To code it up, we have,
// the speed function
fun velocity(v0 : Double, acceleration : Double, time : Double) : Double {
// v0 initial speed
val v1 = v0 + acceleration * time;
return v1
}
Suppose we fix the initial speed, \(v_0 = 0\), and the acceleration, \(1{\text{ m/s}}^{2}\), then the only changing quantity or variable is time. We also note that the speed equation is a linear function in time \(t\). In other words, given a time \(t\), the equation multiples \(t\) by \(a\). That is, the speed increases by \(a\) after each unit time, e.g., a second, is passed. Then, the equation adds the initial speed \(v_0\) as an offset to compute the new speed.

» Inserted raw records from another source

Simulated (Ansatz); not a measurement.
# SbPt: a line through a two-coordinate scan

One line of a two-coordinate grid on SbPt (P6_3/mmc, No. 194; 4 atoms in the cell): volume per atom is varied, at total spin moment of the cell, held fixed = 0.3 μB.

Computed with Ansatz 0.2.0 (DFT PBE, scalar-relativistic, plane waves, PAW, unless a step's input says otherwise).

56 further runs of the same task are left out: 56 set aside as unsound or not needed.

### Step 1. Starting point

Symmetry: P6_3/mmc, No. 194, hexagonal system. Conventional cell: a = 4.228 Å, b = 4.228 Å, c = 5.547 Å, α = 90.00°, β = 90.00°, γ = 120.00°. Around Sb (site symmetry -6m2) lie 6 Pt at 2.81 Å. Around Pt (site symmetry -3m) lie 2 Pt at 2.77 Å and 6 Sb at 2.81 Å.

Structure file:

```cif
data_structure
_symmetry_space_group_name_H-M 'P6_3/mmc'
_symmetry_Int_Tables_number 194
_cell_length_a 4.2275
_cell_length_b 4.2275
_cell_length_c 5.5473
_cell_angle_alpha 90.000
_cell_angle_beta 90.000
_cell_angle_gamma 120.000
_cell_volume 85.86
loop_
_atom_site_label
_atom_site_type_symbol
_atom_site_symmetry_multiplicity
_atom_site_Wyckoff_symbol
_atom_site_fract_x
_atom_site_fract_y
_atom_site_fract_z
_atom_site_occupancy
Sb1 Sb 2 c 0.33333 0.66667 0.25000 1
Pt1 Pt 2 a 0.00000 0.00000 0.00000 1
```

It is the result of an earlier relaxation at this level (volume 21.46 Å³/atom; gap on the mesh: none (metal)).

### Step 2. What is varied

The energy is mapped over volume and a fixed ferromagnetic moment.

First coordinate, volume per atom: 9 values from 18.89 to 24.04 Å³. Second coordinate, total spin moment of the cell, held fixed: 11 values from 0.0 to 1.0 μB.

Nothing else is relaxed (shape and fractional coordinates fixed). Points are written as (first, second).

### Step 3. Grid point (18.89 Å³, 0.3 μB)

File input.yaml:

// the speed function with constant acceleration
// v0 = 0 m/s; a = 1 m/s^2
fun velocity1(time : Double) : Double {
val v1 = velocity(0.0, 1.0, time);
return v1;
}
Alternatively, the new speed after time \(t\) is starting with the initial speed \(v_0\), for each unit time passed, the equation adds an extra \(a\) to the speed until it does it \(t\) times.
\(v_0\), initially.
\(v_0 + a\), after 1 unit of time has passed
\(v_0 + a + a\), after 2 units of time has passed
\(v_0 + a + a + a\), after 3 units of time has passed
\(v_0 + a + … + a = v_0 + a*t = v_1\), after \(t\) units of time has passed
For example, let the initial speed be \(v = 1\text{ m/s}\) and acceleration \(a = 1{\text{ m/s}}^{2}\), then after 1 second, the new speed is
\(v_0 + a = 1\text{ m/s} + 1{\text{ m/s}}^{2} * 1\text{ s} = 2\text{ m/s}\)Coding up this process, we can draw the speed curve.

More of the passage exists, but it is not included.